No Way out of the Debt Crisis
By Claus Peter Ortlieb
[This article published in Konkret 11/12 is translated abridged from the German on the Internet, http://www.exit-online.org/druck.php?tabelle=autoren&posnr=511.]
The austerity dictate prescribed for the euro-zone will only intensify the crisis that should be combated. This is increasingly clear. National economies under the thumb of the “troika” (the International Monetary Fund, the European Central Bank and the European Commission) are carrying out the austerity conditions to the collapse of domestic demand. The triggered or intensified recession makes unemployment rise which necessitates greater social spending while the gross domestic product (GDP) and tax revenues simultaneously decline. As a result, the indicators of state indebtedness, the debt state and the new indebtedness as a percentage of the declining GDP, worsen. The “troika” causes this. On account of its criteria, the troika cannot do anything but tighten the thumbscrew and intensify the austerity conditions which forces down domestic demand again.
This spiral of savings, recession, greater savings and even sharper recession is known from the 1930s in Germany under the slogan “Bruning emergency order” and in the USW where the government of President Hoover followed a similar course. The depression event at that time can be observed now in Southern European crisis countries: an unemployment rate around 25 percent while youth unemployment is at 50 percent. There is one distinction. While governments ruined their own national economies in the 1930s, this job is done in the euro-zone by the German government with the consequences that only the German economy still grows a little while the euro-zone as a whole shrivels economically.

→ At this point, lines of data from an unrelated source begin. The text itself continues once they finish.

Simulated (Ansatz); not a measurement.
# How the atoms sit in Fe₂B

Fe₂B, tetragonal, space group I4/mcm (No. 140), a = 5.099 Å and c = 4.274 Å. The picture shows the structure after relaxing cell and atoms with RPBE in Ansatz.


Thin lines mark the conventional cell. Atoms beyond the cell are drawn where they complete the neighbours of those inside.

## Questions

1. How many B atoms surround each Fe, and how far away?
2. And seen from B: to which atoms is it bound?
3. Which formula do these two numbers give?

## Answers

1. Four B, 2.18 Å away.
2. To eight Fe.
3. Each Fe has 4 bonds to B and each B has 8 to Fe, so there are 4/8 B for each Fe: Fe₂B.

As everyone knows, Keynesianism arose in the 1930s as a reaction to the worldwide economic crisis and the crisis-intensifying economic policy at that time. Its advocates led by Nobel Prize winner Paul Krugman are bewildered about the austerity policy propagated by German politics (cf. the article by Justin Monday in Konkret 8/12). To Krugman, the increasing “ideological blindness” of German politicians can only be explained by their belief “that hard times must be the necessary punishment for earlier excesses.” That the hard times and excesses do not concern the same people is overlooked by Krugman. Economic programs are promoted as an alternative to the austerity policy. “Today governments must spend more money and not less until the private sector can again support the upswing.” Outside Europe, such an economic policy is now actually followed by the US government, the Federal Reserve and China.
The crisis is not as simple as Krugman describes. Keynesianism economic policy assumes that the private sector sill be able to support the upswing some time or other as the famous bottomless barrel. But this presupposition has not been fulfilled for a long while. For more than thirty years, the world economy has only been kept going through (state and private) contracting debts. Keynesianism already broke down in the 1970s when the economic programs now demanded again only led to double-digit inflation rates and were not able to trigger a self-sustaining capital accumulation.
As everybody knows, Keynesianism, was replaced by neoliberalism that contrary to its own monetarist doctrine pursued everything other than a policy of a stable money supply. Rather the state indebtedness was speeded up (as through the excessive armament Keynesianism of US President Reagan) and the deregulation of the financial sector expanding the possibilities for money creation out of credit. Inflation disappeared by shifting massive sums of money from mass consumption and the real economy into the financial sector, more exactly from consumer goods to the stock- and real estate markets (asset inflation), a very desirable effect.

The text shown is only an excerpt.